On a number of occasions we went far beyond our obligations under the terms of the Agreement as we tried to resolve this arms issue. Personally, I have lost count of the number of efforts we made to break through the barriers erected by the unionist leadership.

Last November we acted in good faith during the Mitchell Review negotiations to find a resolution to this weapons issue. Of course, the unionists have never dealt with this issue of arms in anything other than a tactical way. No mention of the one hundred and forty thousand legal weapons in their hands.

Sinn Féin isn’t prepared to sit back and allow the democratic rights and entitlements of nationalists living in the North to be filtered through a unionist prism. Equality is equality is equality.

If the task of creating a level playing field is causing so much difficulty within unionism that is in no small way a measure of how unbalanced the situation is or how they perceive it to be.

There is a huge challenge for the unionist section of our people to come to terms with all of that and a huge challenge for Irish republicans to engage with them constructively on an ongoing basis to win more progressive liberal and pluralist elements, more modern elements of unionism, over to this broader view. I am pleased to say that even in these troubled times that dialogue is continuing.

And while we are committed to this dialogue and to listening as well as talking to unionists, I am very very conscious that we can hardly blame David Trimble for behaving as he does when the British government endorses his position. We can hardly blame David Trimble for threatening a British government when, from his point of view, his tactics pay off. So in all of this the London government cannot escape its responsibilities.

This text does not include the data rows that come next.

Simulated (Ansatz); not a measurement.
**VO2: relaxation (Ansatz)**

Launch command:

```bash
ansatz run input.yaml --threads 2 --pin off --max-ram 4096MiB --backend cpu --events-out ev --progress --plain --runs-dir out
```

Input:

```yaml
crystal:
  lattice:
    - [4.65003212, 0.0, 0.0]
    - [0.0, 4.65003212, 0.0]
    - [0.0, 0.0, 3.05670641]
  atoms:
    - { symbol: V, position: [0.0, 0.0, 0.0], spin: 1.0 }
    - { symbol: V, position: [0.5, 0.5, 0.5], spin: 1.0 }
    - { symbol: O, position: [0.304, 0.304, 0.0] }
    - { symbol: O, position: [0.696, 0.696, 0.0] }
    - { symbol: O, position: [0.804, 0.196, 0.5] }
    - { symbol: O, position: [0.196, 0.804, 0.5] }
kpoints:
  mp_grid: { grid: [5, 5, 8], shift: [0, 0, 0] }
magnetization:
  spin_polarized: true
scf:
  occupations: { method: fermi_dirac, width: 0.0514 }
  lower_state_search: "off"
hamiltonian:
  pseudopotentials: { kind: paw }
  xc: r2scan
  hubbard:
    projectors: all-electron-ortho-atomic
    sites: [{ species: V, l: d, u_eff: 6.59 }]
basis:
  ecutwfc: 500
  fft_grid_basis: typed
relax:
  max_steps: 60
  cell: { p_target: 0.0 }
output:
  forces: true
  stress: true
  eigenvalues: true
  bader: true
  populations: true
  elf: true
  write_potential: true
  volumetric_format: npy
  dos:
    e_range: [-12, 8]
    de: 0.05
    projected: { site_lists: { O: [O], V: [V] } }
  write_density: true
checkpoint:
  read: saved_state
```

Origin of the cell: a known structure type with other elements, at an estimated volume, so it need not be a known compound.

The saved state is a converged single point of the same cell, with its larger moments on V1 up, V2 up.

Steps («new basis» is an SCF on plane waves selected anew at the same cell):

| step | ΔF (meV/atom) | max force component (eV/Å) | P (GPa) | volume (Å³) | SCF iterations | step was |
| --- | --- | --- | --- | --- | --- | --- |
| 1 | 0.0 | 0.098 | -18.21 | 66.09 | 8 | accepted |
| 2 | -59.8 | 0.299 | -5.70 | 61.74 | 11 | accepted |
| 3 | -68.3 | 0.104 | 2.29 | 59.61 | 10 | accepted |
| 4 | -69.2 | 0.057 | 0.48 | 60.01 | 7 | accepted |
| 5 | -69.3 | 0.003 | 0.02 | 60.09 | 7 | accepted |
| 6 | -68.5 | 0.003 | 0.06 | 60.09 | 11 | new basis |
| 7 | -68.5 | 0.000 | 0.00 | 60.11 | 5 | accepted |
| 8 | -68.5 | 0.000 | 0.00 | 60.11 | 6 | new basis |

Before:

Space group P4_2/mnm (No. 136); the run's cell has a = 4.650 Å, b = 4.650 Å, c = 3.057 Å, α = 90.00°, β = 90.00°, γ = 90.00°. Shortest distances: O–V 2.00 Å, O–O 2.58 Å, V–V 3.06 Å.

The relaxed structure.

Peter Mandelson said that they had to suspend the institutions because Mr Trimble would resign unless they did so. There is now no question of David Trimble resigning. In the USA last week Mr. Mandelson said that the institutions could be restored as easily as they were suspended. Why then are the institutions not back in place? Could it be that if Peter Mandelson restored the institutions then David Trimble would once again resurrect his resignation letter? Or could it be that the British government supports the unionist terms for decommissioning? One thing is certain – the way that Peter Mandelson has dealt with the crisis issue has not only prevented an opportunity to get a resolution but it has also made it more difficult to get one in the future.

In November last we persuaded the IRA to enter into discussions with the de Chastelain Commission in return for the unionists going in to the institutions. One outcome of that was that de Chastelain issued a positive report in which he said that “the Commission believes that this commitment [from the IRA], on the basis described above, holds out the real prospect of an agreement which would enable it to fulfil the substance of its mandate”.

Of course, given the rejection of this position by unionism and the British government, and given their undermining of the de Chastelain Commission, this may never be tested.

So, with hindsight I now think that our efforts to resolve this issue in the Mitchell Review was a mistake by us because we relied on others to keep to their commitments.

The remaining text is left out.